Automate Sitemap Reading & Filter URLs for Targeted Content
Streamline sitemap analysis and reduce manual URL identification time by up to 90%, ensuring efficient content discovery.
Manually sifting through large sitemap files to find specific content types is time-consuming and prone to errors. This workflow automatically fetches any sitemap.xml, converts it to a usable format, and filters URLs based on your precise criteria, saving significant manual effort.

Documentation
Sitemap URL Extraction and Filtering
This workflow automates the process of fetching an XML sitemap, parsing its contents, and filtering the URLs based on custom criteria. It's ideal for SEO specialists, content managers, or developers needing to quickly identify specific content types within a website.
Key Features
- Automatically fetches sitemap.xml from any specified URL.
- Transforms XML sitemap data into an easily parsable JSON format.
- Efficiently extracts all individual URLs from the sitemap for detailed analysis.
- Customizable filtering logic to identify URLs matching specific patterns (e.g., .pdf files, specific subdirectories).
- Provides a structured output of filtered URLs for further processing or reporting.
How It Works
1. The workflow starts with a manual trigger, allowing you to run it on demand.
2. A 'Set sitemap URL' node defines the target sitemap.xml URL, which you can easily configure.
3. An 'HTTP Request' node fetches the XML content from the specified sitemap URL.

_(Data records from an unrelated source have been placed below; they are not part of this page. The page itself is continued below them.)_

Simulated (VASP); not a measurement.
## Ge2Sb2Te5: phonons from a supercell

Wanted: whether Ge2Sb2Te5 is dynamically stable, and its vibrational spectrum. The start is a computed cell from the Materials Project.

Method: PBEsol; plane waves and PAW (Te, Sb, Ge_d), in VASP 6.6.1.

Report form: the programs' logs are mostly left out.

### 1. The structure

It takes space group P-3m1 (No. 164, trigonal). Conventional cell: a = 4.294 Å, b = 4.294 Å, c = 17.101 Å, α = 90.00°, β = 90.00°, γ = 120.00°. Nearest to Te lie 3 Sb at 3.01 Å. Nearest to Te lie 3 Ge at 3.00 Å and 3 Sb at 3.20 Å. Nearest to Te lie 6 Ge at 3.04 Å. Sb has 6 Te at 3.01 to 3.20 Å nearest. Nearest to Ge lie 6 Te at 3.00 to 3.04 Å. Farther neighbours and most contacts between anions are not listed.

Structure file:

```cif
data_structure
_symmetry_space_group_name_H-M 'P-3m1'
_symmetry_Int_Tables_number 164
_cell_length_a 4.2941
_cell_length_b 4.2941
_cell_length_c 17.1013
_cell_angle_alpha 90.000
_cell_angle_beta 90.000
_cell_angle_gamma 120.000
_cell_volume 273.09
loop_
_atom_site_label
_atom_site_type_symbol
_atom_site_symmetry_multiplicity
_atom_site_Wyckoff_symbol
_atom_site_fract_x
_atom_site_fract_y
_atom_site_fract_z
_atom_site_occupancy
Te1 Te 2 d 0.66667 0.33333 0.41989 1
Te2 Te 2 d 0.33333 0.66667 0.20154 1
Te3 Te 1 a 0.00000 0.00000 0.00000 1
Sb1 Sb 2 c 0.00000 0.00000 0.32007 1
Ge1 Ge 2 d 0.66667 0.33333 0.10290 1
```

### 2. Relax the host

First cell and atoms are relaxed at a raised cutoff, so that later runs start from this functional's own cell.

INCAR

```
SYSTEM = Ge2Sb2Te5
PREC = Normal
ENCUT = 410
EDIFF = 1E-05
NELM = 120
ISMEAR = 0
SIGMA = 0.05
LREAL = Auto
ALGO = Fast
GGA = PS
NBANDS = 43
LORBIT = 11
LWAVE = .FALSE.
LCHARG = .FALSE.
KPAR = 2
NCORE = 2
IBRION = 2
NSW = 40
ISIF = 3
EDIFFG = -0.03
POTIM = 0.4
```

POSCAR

4. The 'Convert Sitemap to JSON' (XML) node transforms the fetched XML data into a structured JSON object for easier manipulation.
5. The 'Split Out' node then separates each 'url' entry from the 'urlset' array into individual items, preparing them for filtering.
6. Finally, a 'Filter URLs' node applies a user-defined condition (by default, checking if the URL ends with '.pdf') to return only the desired URLs.